Do You Worry About Being Remembered?

     I don't know if it's just part of being a woman or maybe every human feels this way from time to time, but sometimes, out of nowhere, I get into a weird funk. Sometimes it happens when I'm reading a book or when I'm listening to old songs (this is usually what gets me) and I get taken back to a time years ago. Sometimes it happens when I try on a pair of clothes and they no longer fit or when I see a picture of myself and think, "That's not what I look like in the mirror." I can get really down and I start thinking about what it was like in school.
 
     I used to be a very outgoing introvert... I think the terminology might be ambivert, now.... or maybe I'm wrong about that. I was the type of person who liked to go meet people, but after a while, I liked to just be by myself because I overwhelmed myself from trying to get popular. I was the type of person who tried to befriend everyone! I was the person who followed the calling, "Go forth and make disciples" (especially when it was competition time in the youth group.) If I knew you, you probably were getting invited to church all the time.

       I used to be cute and skinny and had many boyfriend prospects. It was nice to know that people liked me and that I could make friends so easily. Perhaps that's why I get into funks now. As a stay-at-home mom, my priorities have changed. My friends are my kids and my family members. Yes, I wonder from time to time if someone thinks about me and has great memories of me just like I do them. It can be discouraging when I think about how large my group of friends were, even though I still had my close group of friends too.

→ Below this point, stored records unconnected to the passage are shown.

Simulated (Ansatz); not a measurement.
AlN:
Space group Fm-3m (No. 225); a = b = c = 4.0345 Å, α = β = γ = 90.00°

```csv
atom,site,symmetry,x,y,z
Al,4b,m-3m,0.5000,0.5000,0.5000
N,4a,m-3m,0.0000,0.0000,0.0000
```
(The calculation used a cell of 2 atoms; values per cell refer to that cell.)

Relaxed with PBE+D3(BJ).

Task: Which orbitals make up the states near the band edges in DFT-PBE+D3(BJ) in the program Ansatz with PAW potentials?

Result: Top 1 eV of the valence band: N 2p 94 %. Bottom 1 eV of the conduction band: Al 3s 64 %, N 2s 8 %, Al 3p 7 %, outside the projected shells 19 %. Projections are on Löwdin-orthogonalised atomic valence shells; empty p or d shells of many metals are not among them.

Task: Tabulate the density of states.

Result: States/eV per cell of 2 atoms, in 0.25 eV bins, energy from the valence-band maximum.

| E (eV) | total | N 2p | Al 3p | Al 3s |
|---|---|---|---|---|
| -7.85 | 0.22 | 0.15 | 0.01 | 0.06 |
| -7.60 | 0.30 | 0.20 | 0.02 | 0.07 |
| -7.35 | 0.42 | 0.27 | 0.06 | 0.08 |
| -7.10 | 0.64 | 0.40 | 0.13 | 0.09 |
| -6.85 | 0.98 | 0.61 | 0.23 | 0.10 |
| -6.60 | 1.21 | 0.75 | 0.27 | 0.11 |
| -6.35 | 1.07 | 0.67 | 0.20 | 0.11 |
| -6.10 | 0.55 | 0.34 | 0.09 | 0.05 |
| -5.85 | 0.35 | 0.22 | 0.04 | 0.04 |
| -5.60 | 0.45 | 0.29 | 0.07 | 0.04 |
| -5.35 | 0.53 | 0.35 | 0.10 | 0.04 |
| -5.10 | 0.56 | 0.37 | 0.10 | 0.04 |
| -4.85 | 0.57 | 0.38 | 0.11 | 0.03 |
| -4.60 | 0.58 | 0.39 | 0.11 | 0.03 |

      I thinks its natural though, to separate from each other. We're all at different parts of life, right now. I've been blessed to get married right out of college and have kids right away. At some point, we had to grow up. We went to different colleges because that was what was right for us. We had to move away because we had better opportunities. When I get into my funk and I wonder if I'm thought of often or even on occasion and hope that I'm thought of fondly, I should be glad to have had those experiences at all. We weren't dumped by our friends, time and life just happened and we should be glad that our friends are happy and wish the best for them.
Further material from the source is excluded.